Other armies are ones you may have heard of before. The Swiss Guard has a long history dating back to The Renaissance when they fought for the French while the Ten Thousand were a crew of Greek warriors recruited by Cyrus the Younger born (circa 400 BC) to reach the Persian throne.
Guns-for-hire, as they are often referred to, are not controlled by the philosophy of an army or driven by the mores of patriotism but are instead fuelled by greed. This is what makes them feared.
And the numbers of security contractors or mercenaries are rising.
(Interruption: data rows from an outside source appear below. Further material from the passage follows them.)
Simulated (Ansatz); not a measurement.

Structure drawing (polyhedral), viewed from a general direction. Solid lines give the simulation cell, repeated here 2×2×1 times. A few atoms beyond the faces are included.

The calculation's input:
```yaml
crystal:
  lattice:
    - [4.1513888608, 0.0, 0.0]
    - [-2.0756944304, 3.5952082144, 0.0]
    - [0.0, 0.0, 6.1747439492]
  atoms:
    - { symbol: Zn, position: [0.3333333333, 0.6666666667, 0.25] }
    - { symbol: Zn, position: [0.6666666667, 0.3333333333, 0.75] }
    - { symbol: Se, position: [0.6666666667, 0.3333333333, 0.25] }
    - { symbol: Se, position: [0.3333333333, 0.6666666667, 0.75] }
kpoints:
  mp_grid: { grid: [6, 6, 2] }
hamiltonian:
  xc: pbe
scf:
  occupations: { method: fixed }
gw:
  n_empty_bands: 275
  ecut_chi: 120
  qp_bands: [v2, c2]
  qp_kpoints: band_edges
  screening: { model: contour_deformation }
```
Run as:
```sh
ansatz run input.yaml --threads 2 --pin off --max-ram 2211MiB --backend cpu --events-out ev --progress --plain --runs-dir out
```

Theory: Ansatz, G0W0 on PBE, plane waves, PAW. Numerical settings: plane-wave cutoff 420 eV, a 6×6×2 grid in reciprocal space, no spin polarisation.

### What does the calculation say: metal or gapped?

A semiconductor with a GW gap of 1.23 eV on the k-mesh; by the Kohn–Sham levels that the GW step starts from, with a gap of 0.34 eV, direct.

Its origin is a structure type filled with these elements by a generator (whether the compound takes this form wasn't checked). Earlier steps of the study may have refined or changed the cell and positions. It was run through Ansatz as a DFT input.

From 2008 to 2010 the number of contractors went up by 67,000 (41 percent), Sean McFate said in his book, The Modern Mercenary. The business experienced a lull in the 17th century, but it has really been after the cold war that conflicts the world over have witnessed the resurgence of shadowy companies that organise, bankroll and train private armies.
The changing nature of warfare and increasing privatisation of the economy helped shuttle this along.
2. In a vicious cycle, profit breeds more war
It’s all about the money when it comes to conflict entrepreneurship — mercenaries and their companies thrive on war to profit.
This can be seen in the amount of money these companies have rolled in post cold-war era. The business of war, has transformed from a multimillion-dollar affair to a multibillion-dollar one, McFate, who is a former mercenary, wrote.
In fact, in the 2017 fiscal year, the Pentagon gave $320 billion to federal contracts, of which 71 percent were for "services" - a head under which the use of PMCs falls. The UK may not be lavishing money on the private security market but nevertheless the foreign office increased spending from £12.6m in 2003 to £48.9m in 2012.
Academi, formerly known as Blackwater, has used war to push for business.
Academi’s founder Erik Prince argued in an op-ed for The New York Times that, “Contractors, not troops, will save the war in Afghanistan.”
“If the president pursues this third path, I, too, would vigorously compete to implement a plan that saves American lives, costs less than 20 percent of current spending and saves American taxpayers more than $40 billion a year,” wrote Prince in 2017.
But despite this claim, industry insiders argue that putting more private boots on the ground is dangerous and will only prolong and breed more conflict.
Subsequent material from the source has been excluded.